Bomb Iran ? No, That Would Be A Stupid Idea
Will Israel attack Iran ? You'd better hope not.
In today’s New York Times Reza Aslan and Bernard Avishai point out some of the reasons why going to war against Iran over nuclear weapons may not be such a great idea:
An Israeli attack on Iran would almost certainly precipitate a devastating regional war with unforeseeable global consequences.
Iran is not Syria, with no immediate capacity to retaliate against a surprise attack on its nuclear sites. Iran is a country of 70 million people, and its commanders, battle-hardened by a brutal eight-year stand-off with Iraq, have the ability and will to engage in a long, protracted war against Israel and American interests. Iran maintains a large military equipped with Russian-made weapons systems, surface-to-surface missiles, combat aircraft, unmanned drones and high-speed torpedo boats capable of destroying large warships.

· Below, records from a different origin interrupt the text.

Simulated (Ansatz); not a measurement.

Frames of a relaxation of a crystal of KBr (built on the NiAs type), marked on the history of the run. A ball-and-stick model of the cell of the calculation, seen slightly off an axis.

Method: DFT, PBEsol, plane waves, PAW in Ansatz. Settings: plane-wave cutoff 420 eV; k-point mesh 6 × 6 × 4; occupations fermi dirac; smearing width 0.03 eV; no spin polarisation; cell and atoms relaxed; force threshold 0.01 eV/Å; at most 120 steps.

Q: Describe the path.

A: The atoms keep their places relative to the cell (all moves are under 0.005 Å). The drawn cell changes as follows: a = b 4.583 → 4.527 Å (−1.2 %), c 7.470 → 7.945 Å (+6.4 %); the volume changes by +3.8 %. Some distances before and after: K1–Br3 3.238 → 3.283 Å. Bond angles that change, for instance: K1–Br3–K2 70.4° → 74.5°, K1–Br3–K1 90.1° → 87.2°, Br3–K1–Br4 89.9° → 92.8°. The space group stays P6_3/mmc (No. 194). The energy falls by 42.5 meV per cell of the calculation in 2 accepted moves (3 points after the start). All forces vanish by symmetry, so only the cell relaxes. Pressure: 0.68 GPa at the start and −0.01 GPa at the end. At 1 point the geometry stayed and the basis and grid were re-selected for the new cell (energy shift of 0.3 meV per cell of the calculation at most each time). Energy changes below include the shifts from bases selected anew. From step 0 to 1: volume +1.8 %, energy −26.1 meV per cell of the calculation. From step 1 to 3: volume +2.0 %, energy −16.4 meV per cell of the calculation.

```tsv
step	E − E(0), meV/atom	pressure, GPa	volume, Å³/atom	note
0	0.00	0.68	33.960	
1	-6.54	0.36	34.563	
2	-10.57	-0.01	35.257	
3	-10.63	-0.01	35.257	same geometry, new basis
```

Iran’s elite Revolutionary Guard has extended its reach from southern Lebanon to South America and maintains proxy forces — again, Hezbollah and Hamas — positioned in Israel’s back yard. They’ll force Israel to fight a war of attrition on multiple fronts.
Israel would likely be compelled to extend its military operations to include Lebanon. That would instantly plunge the entire region into war, likely bring a new intifada onto Jerusalem’s streets and place enormous pressure on leaders in Cairo and Amman to renounce their peace treaties with Israel. If Israeli planes use Saudi airspace, Iran has threatened to attack the kingdom, too.
The United States, for its part, could forget about the withdrawal of its forces from Iraq and the drawdown of troops in Afghanistan. There are up to 30,000 Iranian operatives in Iraq ready to do Iran’s bidding. And Iran enjoys significant loyalty from Afghan officials and warlords, particularly those in the trouble-prone region of Herat.
Iran has repeatedly said that it would, in the case of an attack, shut down the Strait of Hormuz, through which roughly 17 million barrels of oil pass every day, spiking oil prices and devastating America’s financial recovery.
All of this could engender a serious diplomatic crisis between the United States and Russia — respectively Israel’s and Iran’s patrons — at a time when U.S.-Russian relations are improving.
Netanyahu says Iran is led by “a messianic apocalyptic cult” and that failure to attack is appeasement. But surely not every year is 1938, not every statesman who fears the nemesis of war is Chamberlain.
Iran’s leaders, ruthless as they clearly are, are not crazed men looking for a 10-megaton exploding belt. They know that Israel has up to 200 warheads and a second-strike capacity in missile-carrying submarines. They also know that incinerating Tel Aviv means irradiating all of Palestine — that destroying Israel means the destruction of Tehran, Qum and their other great cities. They have repeatedly and formally declared they would make peace with Israel along any lines acceptable to the Palestinians. Nothing will reinforce their hold on power like a surprise attack in which hundreds, if not thousands, are killed.
This argument is very similar to the nightmare scenario laid out by Jeffrey Goldberg in September’s issue of The Atlantic, which I wrote about last month.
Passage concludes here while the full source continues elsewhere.